By Cintra Pollack
The realization came on a stunningly lovely Sukkot afternoon on a Moraga golf course. I’d just smacked a golf ball straight and long. It wasn’t my shot that pleased me, though there is an undeniable satisfaction when the golf ball flies off the club just right; it was my revelation pertaining to the Yom Kippur that had just passed. I turned to Alex, a former coworker/sometime golf coach/always mentor and fellow Jew and exclaimed in joy, “I didn’t have to forgive Jack this year!”
Even though I do not attend synagogue on any regular basis, I do spend a lot of effort reflecting and atoning during the High Holidays. Engaging in the process of forgiving and being forgiven on an annual basis is a tradition I always observe. It’s an important component of my Jewish identity.

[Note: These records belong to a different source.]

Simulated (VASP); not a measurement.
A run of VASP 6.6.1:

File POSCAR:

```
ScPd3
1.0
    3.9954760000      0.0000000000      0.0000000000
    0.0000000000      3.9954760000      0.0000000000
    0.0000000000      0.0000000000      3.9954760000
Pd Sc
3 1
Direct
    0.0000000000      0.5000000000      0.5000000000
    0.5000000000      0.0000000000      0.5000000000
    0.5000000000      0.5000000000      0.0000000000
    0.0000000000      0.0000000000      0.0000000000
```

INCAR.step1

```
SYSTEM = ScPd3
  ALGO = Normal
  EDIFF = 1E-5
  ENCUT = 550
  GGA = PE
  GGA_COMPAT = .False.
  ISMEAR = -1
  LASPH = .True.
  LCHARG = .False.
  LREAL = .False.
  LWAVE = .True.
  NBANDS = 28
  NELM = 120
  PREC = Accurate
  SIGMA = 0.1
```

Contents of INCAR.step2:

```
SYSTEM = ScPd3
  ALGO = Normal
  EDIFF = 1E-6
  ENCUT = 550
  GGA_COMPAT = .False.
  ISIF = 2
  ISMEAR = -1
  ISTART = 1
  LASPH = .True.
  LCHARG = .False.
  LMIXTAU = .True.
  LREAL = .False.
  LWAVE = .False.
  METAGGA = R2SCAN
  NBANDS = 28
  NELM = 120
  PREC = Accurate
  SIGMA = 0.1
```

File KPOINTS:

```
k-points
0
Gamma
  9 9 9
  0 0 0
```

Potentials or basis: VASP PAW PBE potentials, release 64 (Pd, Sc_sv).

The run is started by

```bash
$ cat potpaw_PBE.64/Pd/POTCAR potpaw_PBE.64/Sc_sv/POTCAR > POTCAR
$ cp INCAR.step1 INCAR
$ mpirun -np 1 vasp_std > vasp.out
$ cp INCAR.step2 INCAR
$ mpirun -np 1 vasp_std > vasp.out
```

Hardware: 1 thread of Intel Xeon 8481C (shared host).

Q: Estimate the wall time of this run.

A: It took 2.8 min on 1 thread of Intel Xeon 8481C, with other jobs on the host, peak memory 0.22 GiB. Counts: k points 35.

But back to my former coworker Jack . . . on multiple Kol Nidres, I found myself wrestling with anger towards him. He had demeaned me, behaved arrogantly towards me, and had been extremely patronizing. Suffice to say, his acidic comments made me cry on more than one occasion (which I did as any professional woman would: subtly, in my own office, while pretending to build spreadsheets). Each year I would pledge to just get over it, and the next year I’d find myself in a familiar seething state.
Last year, though, the anger had lifted. The change came partly from my professional development. I had proven myself a competent analyst and once I had made Jack money, he was much more respectful to me. More likely, though, the shift came because I changed jobs and I no longer worked under him. I daresay that by Yom Kippur last year there were aspects of Jack I missed and admired such as his dry humor and his ability to do complex equations in his head during meetings. I also noticed what a great coach he was of his daughter’s basketball team. What a relief it was not to have had to forgive him and instead to see some good in him!
It felt like failure to forgive the same things over and over. It was even harder to absolve myself of my own repeat offenses. I may have been able to finally forgive Jack by limiting my contact with him, but what could I do about myself?
Self-forgiveness was then and still is the hardest for me, as I imagine it is for many. The person I was, the person I am and the person I aim to be are never quite together at one place at one time. It’s a work in progress every year. But that struggle is one of the greatest privileges the High Holidays offer.
I used to live near a place that often had witty aphorisms and pithy thoughts on a sign out front. One such saying stuck with me in particular: “It’s hard to fall when you are on your knees.” The process of atoning during the High Holidays reminds me how glad I am that Judaism presents me with more ways to repent than falling to my knees. In Judaism, during prayer, we stand up, we sit down, we move forward and backwards. We use our voices and our hands as we beat our chests and of course, our ears and eyes. When we ask others for forgiveness, we physically go to them. To live life on one's knees may be a method not to sin, but it is not a dynamic way to engage the world or to repent.
We transgress, we progress, and we possibly regress, but we are not static. There is a risk we will misstep and we may fall. We know we may end up in the same place next year, but we also have the possibility of getting there via a different path. Better yet, perhaps next year we will find ourselves somewhere new, somewhere better.
Cintra hails from Denver, Colorado where she is an investment manager by day and a (wannabe) chef by night. When she's not doing either of these things, she may be found hiking, writing, rowing, reading, golfing, knitting, practicing yoga, or indulging her cat.